Shaft Tilt

For best performance in forward flight, the fuselage angle of attack should correspond to its minimum drag condition. Since the tip path plane angle of attack must be nose-down to produce the proper balance of forces, a fuselage whose longitudinal axis is parallel to the rotor may be generating more drag than it would if designed to fly more level. To minimize fuselage drag, many helicopters are built with nose-down shaft tilt. A typical value. is —5°. Higher values might be desirable for very high speed helicopters, but the designer must consider the effects on hover attitude where the rotor must be horizontal. A helicopter with high shaft tilt would hover with the fuselage tilted far nose up, with possible effects on field of view and seat comfort.

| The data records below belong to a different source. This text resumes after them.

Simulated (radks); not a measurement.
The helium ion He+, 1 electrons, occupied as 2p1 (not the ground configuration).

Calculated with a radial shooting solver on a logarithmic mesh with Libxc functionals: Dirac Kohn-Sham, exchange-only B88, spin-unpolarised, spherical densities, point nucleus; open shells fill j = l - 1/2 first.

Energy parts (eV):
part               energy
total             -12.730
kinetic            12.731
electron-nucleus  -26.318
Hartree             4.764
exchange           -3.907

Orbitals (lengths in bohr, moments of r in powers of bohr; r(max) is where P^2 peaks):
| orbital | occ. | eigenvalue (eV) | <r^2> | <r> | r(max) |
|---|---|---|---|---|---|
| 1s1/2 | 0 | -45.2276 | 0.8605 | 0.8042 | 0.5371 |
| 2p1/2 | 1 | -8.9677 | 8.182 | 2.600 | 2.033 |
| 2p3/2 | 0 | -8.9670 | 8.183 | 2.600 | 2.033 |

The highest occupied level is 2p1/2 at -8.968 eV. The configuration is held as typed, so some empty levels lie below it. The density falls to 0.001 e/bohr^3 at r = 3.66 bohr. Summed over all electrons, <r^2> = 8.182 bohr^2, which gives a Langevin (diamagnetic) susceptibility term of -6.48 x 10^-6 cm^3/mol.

The aerodynamicist and the weights engineer could save themselves considerable later work if they could convince the designer to make his layout drawings with the waterlines perpendicular to the rotor shaft. Drag optimization would then be done with fuselage tilt with respect to the waterlines instead of shaft tilt. This would simplify analyses in which both vertical and longitudinal positions of the center of gravity are used.

Flare Angle

A parameter that is affected by the nose-down shaft (or nose-up fuselage) tilt is the maximum fuselage angle that can be achieved during a landing flare without doing structural damage by striking the ground with the fuselage aft end or the tail rotor. Unless special provisions are made, such as a sturdy tail boom and a shock­absorbing tail landing gear, the maximum shaft flare angle is that reached as the main landing gear and the aft end of the tailboom or tail wheel/skid touch simultaneously. The higher this angle, the better will be the final deceleration capability. A survey of many helicopter side views such as those in Appendix В indicates that designers believe that a flare angle of at least 8° is desirable. Note that some designers—such as those of the Hughes AH-64—have preferred simply to make their tail booms sturdy enough to withstand a significant landing impact.